Published: January 24, 2022
The James Webb Space Telescope (JWST) has reached its final resting place at the Lagrange Point 2, a relatively stable area in space where it will be calibrated and prepared to peer deep into the universe’s past. (Image: NASA/Desiree Stover CC0 1.0)

On Jan. 24, the James Webb Space Telescope (JWST) successfully reached its observation point dubbed the “Lagrange Point 2” (L2) some 1.5 million kilometers (932,057 miles) from Earth on its nightside. 

After a roughly 30 day trip through the vacuum of space the JWST was nudged into place with a short five-minute thruster burst. Over the coming months, operators on Earth will tune the telescope to get it ready to peer billions of years into the past, some 250 million years after the theoretical Big Bang. 

The next task for scientists includes switching on four instruments attached to the telescope and focusing its primary reflector which spans 6.5 metres.

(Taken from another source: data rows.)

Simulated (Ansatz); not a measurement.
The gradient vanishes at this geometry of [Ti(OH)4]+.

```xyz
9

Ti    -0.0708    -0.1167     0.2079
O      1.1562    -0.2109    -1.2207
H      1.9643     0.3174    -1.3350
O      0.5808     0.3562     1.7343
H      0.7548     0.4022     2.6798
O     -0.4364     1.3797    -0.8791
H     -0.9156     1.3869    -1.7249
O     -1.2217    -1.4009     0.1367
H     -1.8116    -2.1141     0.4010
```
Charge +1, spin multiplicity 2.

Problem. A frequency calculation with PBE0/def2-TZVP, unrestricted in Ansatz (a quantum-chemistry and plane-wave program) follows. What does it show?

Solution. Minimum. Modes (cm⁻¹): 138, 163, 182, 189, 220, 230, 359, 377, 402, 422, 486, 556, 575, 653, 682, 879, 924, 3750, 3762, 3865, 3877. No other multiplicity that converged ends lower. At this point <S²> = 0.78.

Charlie Atkinson, chief engineer, told the BBC, “There’s a pretty intensive effort to take all of those 18 segments from their current state and get them to act as one big mirror, and also to get the secondary mirror into its optimised condition,” adding that, “We do this using the science images, which is why we need to get the science instruments activated and checked out with some initial calibration work.”

The JWST is the successor to the infamous Hubble Space Telescope and was launched on Dec. 25 by an Ariane-5 rocket from French Guiana. The telescope has the ability to capture images of the very first stars forming in the universe and to identify distant planets to see if they may be habitable. 

While Europe’s Ariane-5 rocket gave the telescope a near perfect trajectory and velocity to make the trip to the L2 scientists did have to initiate two course correction burns — not including its final thruster burn — to get the telescope to its planned destination.  

The L2 point was chosen because it is located in one of five gravitational “sweet-spots” in the solar system where satellites can hold their position with few orbital adjustments, thus conserving fuel. The telescope has enough fuel to continually operate for approximately 20 years.

The position also serves up the perfect temperature for the telescope to operate. The JWST is designed to view the universe in infrared light and must maintain super-cold conditions for its hardware to work. A large sunshield blocks the sun’s rays from hitting optics and instruments on the JWST, cooling them to about -230 Celsius (-382 Fahrenheit).

Since the telescope uses infrared light it has the ability to peer through dust to see stars that otherwise would be obscured. 

Jean-Paul Pinaud, who leads the Northrop engineers that keep the JWST on track told the BBC, “L2 is pseudo-stable. The flight operations team is preparing routine station-keeping burns. They’ll be doing those every 20 days or so with the trajectory calculations provided by our flight dynamics team. We’ll set them up in a similar way, and then fire the thruster. But the burns will be quite small.”

The team in charge is in the midst of calibrating the telescope and aligning its 18 individual mirror segments, an endeavor that is expected to take upwards of three months. The alignment of the mirror segments will be brought down from millimeters to nanometres.

“Similar adjustments will be applied to the 74cm-diameter secondary reflector which sits out in front of the primary mirror and is used to bounce light back towards the instruments,” the BBC reported. 

Kyle Hott, the mission systems engineering lead at Northrop told the BBC, “It’s pretty incredible to think that it was all just a concept on paper decades ago, and now it’s actually here, arriving at L2. Morale is high and we’re so very excited.”